Wednesday, February 17, 2021

Sermon - Ash Wednesday 1021

 What became of sin?

On Sunday, I told one story about a former parishioner.  I thought today I would share another.  Dorothea Pletta was a member of University Lutheran, in Clemson.  She died in December of 2002.  There are many occasions and reasons to remember her.  For me, Lent is chief among them.  I won’t say that Dorothea loved Lent – how could anyone “love Lent?”  But she understood Lent, and she appreciated Lent, and she wanted Lent to do for her and for others what she knew Lent could do.

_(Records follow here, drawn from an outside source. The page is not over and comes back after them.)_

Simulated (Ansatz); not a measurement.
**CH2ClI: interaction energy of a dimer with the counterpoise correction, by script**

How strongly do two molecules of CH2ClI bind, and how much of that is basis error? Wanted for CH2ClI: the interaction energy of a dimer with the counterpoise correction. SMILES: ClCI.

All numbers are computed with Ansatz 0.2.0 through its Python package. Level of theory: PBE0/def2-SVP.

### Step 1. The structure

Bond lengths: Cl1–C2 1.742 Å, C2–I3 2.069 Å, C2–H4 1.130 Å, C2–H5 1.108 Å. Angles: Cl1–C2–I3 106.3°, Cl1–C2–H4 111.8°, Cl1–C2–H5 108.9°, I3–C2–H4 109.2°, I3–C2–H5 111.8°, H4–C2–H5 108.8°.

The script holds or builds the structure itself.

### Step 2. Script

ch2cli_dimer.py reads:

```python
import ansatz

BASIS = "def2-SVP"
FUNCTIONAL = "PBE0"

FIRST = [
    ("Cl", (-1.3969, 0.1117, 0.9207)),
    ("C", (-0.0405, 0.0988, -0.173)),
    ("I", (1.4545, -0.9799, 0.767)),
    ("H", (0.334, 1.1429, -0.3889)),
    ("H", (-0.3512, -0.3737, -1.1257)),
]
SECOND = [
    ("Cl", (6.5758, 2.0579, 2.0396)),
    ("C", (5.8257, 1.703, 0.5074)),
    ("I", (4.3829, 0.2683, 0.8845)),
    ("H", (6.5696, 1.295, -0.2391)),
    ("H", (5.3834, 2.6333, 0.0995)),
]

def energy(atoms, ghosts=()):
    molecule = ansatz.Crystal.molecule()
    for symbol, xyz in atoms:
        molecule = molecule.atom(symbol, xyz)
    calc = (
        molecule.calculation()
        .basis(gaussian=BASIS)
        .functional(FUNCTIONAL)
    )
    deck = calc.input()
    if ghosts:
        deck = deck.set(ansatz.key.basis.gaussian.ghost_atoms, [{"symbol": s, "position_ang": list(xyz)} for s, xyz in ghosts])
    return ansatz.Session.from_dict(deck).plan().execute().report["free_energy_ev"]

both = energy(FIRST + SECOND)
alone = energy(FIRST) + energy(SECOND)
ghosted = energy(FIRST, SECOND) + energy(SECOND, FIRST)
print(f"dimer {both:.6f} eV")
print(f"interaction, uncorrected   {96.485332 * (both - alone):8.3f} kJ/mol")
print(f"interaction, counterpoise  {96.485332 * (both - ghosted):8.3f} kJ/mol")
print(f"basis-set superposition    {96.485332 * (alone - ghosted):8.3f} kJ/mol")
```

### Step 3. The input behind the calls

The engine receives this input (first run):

 I remember the January when she came to the office, bearing a gift for me.  It was a book about sin.  She wanted to give it me, and to suggest that the Lenten season provided the perfect opportunity to talk about sin.  The phrase she loved to repeat to me - the phrase with which she would challenge me - was “What ever happened to sin?”

 “What ever happened to sin?”  It is a good question.  We live in a world in which there is very little encouragement to take responsibility for our transgressions.  It is popular (and somewhat expected) that if an error is detected we will find some way to blame another or excuse the offender because of an earlier offense they had suffered.  We are a society which is rapidly loosing the ability to acknowledge our transgressions.  We are a society loosing the ability to confess.  And as a result, we are a community in danger of loosing the opportunity to hear a word of forgiveness.

 Another saintly member of University Lutheran would often remind me that there are enough things beating us down without the Church constantly reminding us that we are sinners.  I hear that critique as well -  and I embrace it.  There is nothing more important than for all of us to be spared those humiliating, degrading situations in which we are chided, ridiculed, and condemned.  We need a release from those voices which would attempt to reinforce in us a mistaken notion that we are without value.  We need to be lifted up and aided in our attempts to stand on our own feet.  We need to be surrounded by a community and supported by a God who understands how important it is for us to know our worth.  We need to be forgiven, not constantly reminded of our transgressions.  I could not agree more.

 The learning to be gleaned form both these voices is to understand that there are many things which do beat us down and seek to destroy us.  The gift offered in the response is to realize that there is a way out of this conundrum and that way is the way of Christ.   It is a way which calls upon to take seriously the sin which separates us from God.  It is a way which reminds us that unless we acknowledge the sin it will elude our attempts to deal with it.

 Far from holding us down and making us captive to our transgressions, Lent is an opportunity to acknowledge.   Acknowledging is the first step in overcoming.  And overcoming is the gift God gives us in Christ.

 Somewhere along the way - probably in our childhood - we got stuck on our understanding of sin.  We identify it with the little, mischievous things a child is prone to do.  As we became adults, we continued to think of sin in the same way.  The only difference is that we begin to associate it with the big, mean things adults sometimes do to one another.  Stuck in this notion of sin, we think of Lent as a time to identify and confess all the ugly jokes, all the stolen candy bars, and all the little white lies we have told.  We think of the sin(s) we commit.   We fail to address the Sin which separates us from God.

 Between trying to lead the confirmation ministry students and offering an adult course on Luther’s Small Catechism, I have been reading a lot of Luther’s writings.    In preparing for one or the other, I came across a statement which might be helpful to us tonight: 

 Luther said that sin is unfaith.  It is lack of trust in God and therefore a lack of willingness to embrace God’s will for our lives.  One expression of unfaith, or sin, is trusting in one’s own virtue and moral character rather than God’s grace and power.  Another is self-centeredness, which alienates us from God and each other.

 Sin is not merely the breaking of some arbitrary rule set by some reigning tyrant.  God’s complaint against us has nothing to do with power or control – it has everything to do with receiving and celebrating the fullness of life which God extends to us.  The transgressions which we are invited to lay at the altar are those actions, inactions, words and thoughts which reduce life.  To confess our sins is not an exercise in identifying those miniscule half-verses which say to us “thou shalt not….”  It is a chance to admit we do not live the life God wants for us.  It is an opportunity to examine how we might more fully receive the grace of God.

 The disciplines of Lent are not designed to bring us down or make us cower.  They are intended to help us identify that which separates us from God, from one another, and from ourselves.  The invitation of Lent is to acknowledge and then to lay these things at the foot of the cross.  It is there that we receive grace and healing.

 Amen.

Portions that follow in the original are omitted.